Background information

What factors influence the frequency of large wildfires?

The frequency of large wildfires is influenced by a complex combination of natural and human factors.[1] Temperature, soil moisture, relative humidity, wind speed, and vegetation (fuel density) are important aspects of the relationship between fire frequency and ecosystems.[1] Forest management and fire suppression practices can also alter this relationship from what it was in the preindustrial era.

How do fire management practices affect wildfire risk?

In addition to climate change, historic fire suppression has played a role in wildfire activity.

Past fire suppression has led to changes in fuels, fire frequency, and fire intensity in some southwestern ponderosa pine and Sierran forests but has had relatively little impact on fire activity in portions of the Rocky Mountains and in the low-lying grasses of southern California.[2]

Changes in firefighting practices over time—such as more frequent use of intentional burning to clear fuels as a fire suppression tactic—may have had impacts on the boundaries of burn areas, but generally, the effects of human development vary regionally, in some cases increasing fire activity and in others decreasing it.[2] 

Regardless of changes in the landscape due to forest management, hotter and drier conditions due to human-caused climate change make it easier for fires to spread. Observations show that climate change has already had a hand in shaping fire seasons, especially in California and the western United States.

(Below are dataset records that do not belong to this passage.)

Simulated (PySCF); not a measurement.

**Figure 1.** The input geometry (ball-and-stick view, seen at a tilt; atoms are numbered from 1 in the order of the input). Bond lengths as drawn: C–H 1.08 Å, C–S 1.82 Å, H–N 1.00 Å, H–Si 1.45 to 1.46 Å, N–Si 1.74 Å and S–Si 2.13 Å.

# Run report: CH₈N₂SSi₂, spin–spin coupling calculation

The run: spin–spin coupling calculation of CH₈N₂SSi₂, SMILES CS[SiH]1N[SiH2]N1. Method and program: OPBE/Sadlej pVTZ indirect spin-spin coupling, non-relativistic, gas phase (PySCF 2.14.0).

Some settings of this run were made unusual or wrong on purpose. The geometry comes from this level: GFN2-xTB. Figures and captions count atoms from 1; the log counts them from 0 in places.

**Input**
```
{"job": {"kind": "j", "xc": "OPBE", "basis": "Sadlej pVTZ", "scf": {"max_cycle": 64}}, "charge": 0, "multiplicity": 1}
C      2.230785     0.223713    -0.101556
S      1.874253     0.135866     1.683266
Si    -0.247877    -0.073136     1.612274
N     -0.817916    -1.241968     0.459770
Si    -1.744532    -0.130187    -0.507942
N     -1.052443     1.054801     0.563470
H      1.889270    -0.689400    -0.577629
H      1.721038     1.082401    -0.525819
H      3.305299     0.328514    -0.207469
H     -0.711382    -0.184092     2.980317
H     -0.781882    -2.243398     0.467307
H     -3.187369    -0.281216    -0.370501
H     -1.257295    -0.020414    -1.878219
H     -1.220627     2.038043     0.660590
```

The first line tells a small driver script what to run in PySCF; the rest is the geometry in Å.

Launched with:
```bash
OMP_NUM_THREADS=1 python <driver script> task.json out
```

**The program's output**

What is vapor pressure deficit (VPD) and how does it monitor surface dryness?

The amount of water in the air can be measured in terms of pressure; the more water there is in the air, the greater the pressure it exerts at the surface. Vapor pressure deficit (VPD) measures how much water is in the air versus the maximum amount of water vapor that can exist in that air, what's known as the saturation vapor pressure (SVP). As air warms, its capacity to hold water increases. Thus, its SVP increases as well. The greater the difference between the air’s actual water vapor pressure and its saturation vapor pressure, the more potential it will have to suck moisture from the ground.

VPD is used to measure dryness, or aridity, near the Earth's surface. It is directly related to the rate at which water is transferred from the land surface to the atmosphere. For example, as VPD increases—which means the air is less saturated with water—plants need to draw more water from their roots, which can cause the plants to dry out and die.

US wildfire trends and climate change

There is a link between a warmer, drier climate and wildfires.

- Jennifer Balch, fire ecologist at the University of Colorado, Boulder [3]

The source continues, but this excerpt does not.